Q: Talking about your game in general, which areas do you think you are NBA ready, and what areas do you think need improvement?
A: I think my mid-range is pretty good. I think I have a pretty good IQ and I can rebound well for my size. I need to get better at long-range shooting and defense. NBA games are completely different games; you think a little quicker, be faster and put yourself in the right positions.
Q: How does playing under Doug Collins differ than under Thad Matta? When Doug Collins is on the sidelines does it feel like you’re watching TNT Basketball?
A: Coach Matta was a little more relaxed and gave you a little more freedom. Coach Collins is a little tougher because he wants you to learn more about the game. He knows a lot about the game and wants to help you improve right away. He tries to perfect your game, and he can because he knows a lot about basetball.
Q: Have you tried any of the cheese steaks in Philadelphia yet?
A: Yeah, I went to Geno’s and it was pretty good.
Q: Are you making any plans to go to Pat’s to try to compare to two cheese steaks?
A: No, I am not really supposed to be eating that type of food so I am trying to stay away from it.

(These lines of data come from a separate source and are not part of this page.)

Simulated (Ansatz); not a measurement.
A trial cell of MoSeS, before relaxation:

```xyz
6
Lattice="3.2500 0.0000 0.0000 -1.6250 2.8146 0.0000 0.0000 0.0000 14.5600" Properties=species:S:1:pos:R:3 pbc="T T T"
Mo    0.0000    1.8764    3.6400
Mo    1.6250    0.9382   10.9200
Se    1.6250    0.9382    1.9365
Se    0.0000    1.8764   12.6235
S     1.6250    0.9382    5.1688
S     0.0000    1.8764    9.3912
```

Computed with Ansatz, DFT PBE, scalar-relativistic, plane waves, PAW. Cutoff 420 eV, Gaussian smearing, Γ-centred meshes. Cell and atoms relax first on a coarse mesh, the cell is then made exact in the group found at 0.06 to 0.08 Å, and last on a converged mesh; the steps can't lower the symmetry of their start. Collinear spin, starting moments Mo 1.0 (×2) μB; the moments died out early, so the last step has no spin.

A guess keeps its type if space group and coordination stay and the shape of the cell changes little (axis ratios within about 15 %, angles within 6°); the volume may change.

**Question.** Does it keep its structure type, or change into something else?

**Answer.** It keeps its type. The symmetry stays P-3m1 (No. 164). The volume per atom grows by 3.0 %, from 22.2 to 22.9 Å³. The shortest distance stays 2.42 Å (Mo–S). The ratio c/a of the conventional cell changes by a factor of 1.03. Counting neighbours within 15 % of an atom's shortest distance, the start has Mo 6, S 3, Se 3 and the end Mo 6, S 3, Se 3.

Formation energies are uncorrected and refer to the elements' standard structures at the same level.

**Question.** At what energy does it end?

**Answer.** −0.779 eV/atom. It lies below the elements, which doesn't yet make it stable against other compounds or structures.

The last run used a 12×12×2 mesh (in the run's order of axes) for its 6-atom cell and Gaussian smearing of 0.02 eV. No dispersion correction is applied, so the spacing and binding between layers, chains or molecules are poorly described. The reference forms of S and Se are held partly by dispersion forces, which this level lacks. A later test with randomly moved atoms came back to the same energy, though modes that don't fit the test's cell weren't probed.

Q: Can you talk a little about the work you’re doing this summer? What’s your typical work-out day like?
A: I wake up and start with agility drills. Then I’ll shoot on the court for two hours. After that I’ll lift weights. My day usually starts at 8 o’clock and ends around 12:30. I’ll go back to do more for an hour or so at night.
Q: Anything in particular that you are working on during the shoot drills?
A: I’m just working on my overall game. I am trying to focus a little more on coming off screens and my ball handling.
Q: How’s your 3-point shooting coming along? I know you didn’t take many 3-point shots in college.
A: It’s going pretty well. I think I make my fair share of 3-point shots when I work out. I feel alright.
Q: What surprised you the most about playing in summer league?
A: Just the fact that there are only five days for everything. And the calls are a little tight in the Summer League. When you watch the NBA Finals, you see Ray Allen and Derek Fischer guarding each other, and it’s almost like a wrestling match. In Summer League, the fact is: you can’t do that, the refs don’t appreciate [it].
Q: When you were younger you had a lot of health problems, how has that affected you as a basketball player?
A: At a young age, you go through a lot of stuff. And I realized that I can pull myself up from any obstacle. I’m going to persevere and come out on top no matter what I do.
Q: How have your two brothers helped you develop while you had your back problems out in Ohio State?
A: They’re my brothers, you know. If there is something that I don’t know, they’ll show me. They’ve always supported me and everything like that. It’s nice to have brothers to always support me.
Q: I saw you twittering that you have the same agent as Michael Jordan. Have you [and Michael] talked?
A: I talked to him for about 30 seconds. I didn’t want to bother him too much. But he’s cool.
Q: What did [Michael Jordan] talk to you about?
A: He just asked me if I was ready for the NBA and how my workouts are going.
Q: Do you think you can beat him one-on-one?
A: Right now? I sure hope I could. He’s not really in basketball shape anymore.
Q: How do you plan on bringing basketball back to Philadelphia like the Phillies, Flyers, and Eagles, with its other teams pretty much dominating right now? How do you want to bring the Sixers back to where they were in the mid 80s when they were winning a lot?
A: I think one thing is to have and to recognize that I’m just one part of the team that is going to work hard, and I think I can do that. I’m just going to play as hard as I can. I think I can do that, if that happens today, tomorrow, a month from now, two months from now, a year from now, or two years from now. I think that’s the step in the right direction. We’re going to start winning and making this city excited.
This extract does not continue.